Thinking beyond land access

There is insufficient public deliberation concerning supplemental measures required for land reforms to be effective.

The MQM’s recent decision to introduce a land reforms bill into parliament has rekindled a long neglected, yet increasingly urgent, debate for our country. Whatever the political motivations of the MQM may be, its proposed bill has at least stirred things up, and indicated that land reforms are not yet a dead issue in Pakistan. Side-stepping the political controversies surrounding the proposed Redistributive Land Reforms Bill 2010, this article will instead aim to contribute to the debate concerning the overall utility of land reforms.

No one denies that agriculture plays a vital role in our national economy. There is also consensus on the need to increase our overall agricultural productivity. However, the manner in which this goal can be achieved is where the differences in opinions seem irreconcilable. The need for land redistribution remains a major bone of contention.

The mainstream economic argument, endorsed by institutions like the World Bank, is that land redistribution in Pakistan will only serve to increase land fragmentation, which discourages investment required to boost agricultural productivity. Proponents of this approach are nudging the government to adopt the idea of corporate farming. The previous government had even passed a corporate farming ordinance, paving the way for leasing state land to agribusinesses. The World Bank is also trying to facilitate such processes by computerisation of land records to enable expedient agricultural land transactions.

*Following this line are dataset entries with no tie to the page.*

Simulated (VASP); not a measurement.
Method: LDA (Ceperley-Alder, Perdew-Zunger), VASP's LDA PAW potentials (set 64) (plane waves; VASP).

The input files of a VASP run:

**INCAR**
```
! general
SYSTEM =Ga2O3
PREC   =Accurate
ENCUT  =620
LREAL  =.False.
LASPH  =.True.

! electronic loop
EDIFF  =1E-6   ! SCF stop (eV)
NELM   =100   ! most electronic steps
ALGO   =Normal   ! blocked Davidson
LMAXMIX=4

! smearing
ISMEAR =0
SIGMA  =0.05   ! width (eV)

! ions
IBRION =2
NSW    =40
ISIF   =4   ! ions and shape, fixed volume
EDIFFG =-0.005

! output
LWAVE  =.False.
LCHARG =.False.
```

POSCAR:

While agribusiness may be able to invest more resources in agricultural production, and even pay agricultural labourers better salaries than landlords, opponents question how many more jobs the heavily mechanised agribusiness could create. It is also legitimate to ask if promoting export-driven agribusiness is a good idea for a country facing an alarming increase in food insecurity and water scarcity.


It is also hard to deny that rural poverty in Pakistan is evidently related to landlessness. The dependency of sharecroppers and daily wage labourers on landlords prevents both their socio-economic and political empowerment.

Secure access to land is considered the most powerful antidote to this widespread destitution and marginalisation. But to achieve their ambitious aims, land reforms need to go beyond provision of land alone. Proponents of land reforms must learn from international experience across Africa and Latin America which shows that just giving people land does not make them better off or even more empowered. Securing these broader goals requires that land redistribution be accompanied by a range of other measures simultaneously implemented under a comprehensive rural development strategy. Such a strategy must be devised to focus on small farmers or else tokenistic attempts at redistribution will do little to change existing disparities.

The MQM’s proposed bill has paid scant attention to such details and so far there is also insufficient public deliberation concerning the relevant supplemental measures required for land reforms to be effectively undertaken in a Pakistan-specific context.

Published in The Express Tribune, December 24th, 2010.